That aside I was ok with photos in ads where they helped understand what was being offered. There would be very few cases video is needed, from the buyer's perspective, and is where the wheels fell off.
I get what you're saying, and I have fond memories of advertising pictures in print publications. Further to the point you made later regarding hobbies, I especially liked photos in electronics magazines. But that kind of response is why I included them in my thought experiment ban. Even still pictures can be powerfully propagandistic, promising kinds of emotional and spiritual fulfillment which the product either doesn't deliver or, worse, delivers for just long enough to instill a desire for more. An extreme example of this is pornographic photos and drawings.
TV advertising however annoyed me even as a child, because it was so intrusive.
That said, there were TV commercials which I looked forward to, and still remember six decades later. Thinking about this just now, it occurs to me that advertising might best be described as "weaponized culture". It uses elements of our culture which arose from our animal needs and desires, distills them, and delivers them as a needle delivers a drug.
One regional difference I have noticed in my world travels is bill boards, particularly those massive ones on the sides of motorways. Here in New Zealand they are practically non-existent, compared with parts of the USA and China, where they are a major eyesore.

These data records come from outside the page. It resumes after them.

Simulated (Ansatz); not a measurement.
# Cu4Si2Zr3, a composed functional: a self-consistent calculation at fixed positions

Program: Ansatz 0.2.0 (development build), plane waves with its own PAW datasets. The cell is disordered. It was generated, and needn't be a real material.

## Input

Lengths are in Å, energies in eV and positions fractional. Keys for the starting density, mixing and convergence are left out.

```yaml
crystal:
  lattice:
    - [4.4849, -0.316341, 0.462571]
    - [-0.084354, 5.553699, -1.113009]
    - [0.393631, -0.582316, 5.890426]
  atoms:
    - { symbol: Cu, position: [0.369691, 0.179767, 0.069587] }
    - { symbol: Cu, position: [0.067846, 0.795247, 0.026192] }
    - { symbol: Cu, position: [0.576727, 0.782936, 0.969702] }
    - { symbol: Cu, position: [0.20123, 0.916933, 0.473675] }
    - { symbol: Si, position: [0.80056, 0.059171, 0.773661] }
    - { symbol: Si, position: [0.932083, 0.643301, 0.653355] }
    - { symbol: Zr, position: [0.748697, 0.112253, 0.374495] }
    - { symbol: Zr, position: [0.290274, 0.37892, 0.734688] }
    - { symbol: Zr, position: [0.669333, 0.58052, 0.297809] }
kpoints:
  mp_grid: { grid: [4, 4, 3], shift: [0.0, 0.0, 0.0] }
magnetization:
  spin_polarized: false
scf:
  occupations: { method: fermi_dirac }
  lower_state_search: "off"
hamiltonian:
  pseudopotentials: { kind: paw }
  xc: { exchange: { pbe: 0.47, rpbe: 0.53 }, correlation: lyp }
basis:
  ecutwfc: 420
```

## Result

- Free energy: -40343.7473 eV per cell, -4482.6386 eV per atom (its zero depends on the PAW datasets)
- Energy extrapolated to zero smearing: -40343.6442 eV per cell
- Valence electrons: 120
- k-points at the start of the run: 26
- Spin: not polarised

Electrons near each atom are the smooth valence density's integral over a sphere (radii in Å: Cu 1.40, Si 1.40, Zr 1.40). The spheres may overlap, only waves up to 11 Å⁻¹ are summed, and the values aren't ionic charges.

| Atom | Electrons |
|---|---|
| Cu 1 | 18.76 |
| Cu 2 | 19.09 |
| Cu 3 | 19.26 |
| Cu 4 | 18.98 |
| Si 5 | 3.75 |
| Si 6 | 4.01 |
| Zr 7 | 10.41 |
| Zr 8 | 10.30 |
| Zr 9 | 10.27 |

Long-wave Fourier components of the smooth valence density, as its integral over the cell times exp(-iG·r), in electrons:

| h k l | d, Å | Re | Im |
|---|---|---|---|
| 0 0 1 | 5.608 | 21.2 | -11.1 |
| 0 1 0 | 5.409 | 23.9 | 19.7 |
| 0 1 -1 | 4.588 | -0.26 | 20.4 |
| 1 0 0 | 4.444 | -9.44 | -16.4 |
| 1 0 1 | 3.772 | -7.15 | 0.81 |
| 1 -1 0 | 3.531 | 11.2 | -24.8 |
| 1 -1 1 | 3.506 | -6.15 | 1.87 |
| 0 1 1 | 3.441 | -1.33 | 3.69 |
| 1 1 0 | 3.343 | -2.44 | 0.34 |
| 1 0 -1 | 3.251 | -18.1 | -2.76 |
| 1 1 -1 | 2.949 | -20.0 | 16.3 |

Here in my part of Canada we have a new roadside phenomenon. They are electronic billboards which look something like an inverted golf club, with the handle in the ground and a giant video screen covering the face of the club. These things are very high, so if they catch a driver's attention then the driver is moving his eyes even farther off the road ahead. I wonder how many accidents these things will cause. More pain and death as sacrifices to the god of wealth concentration. Yay!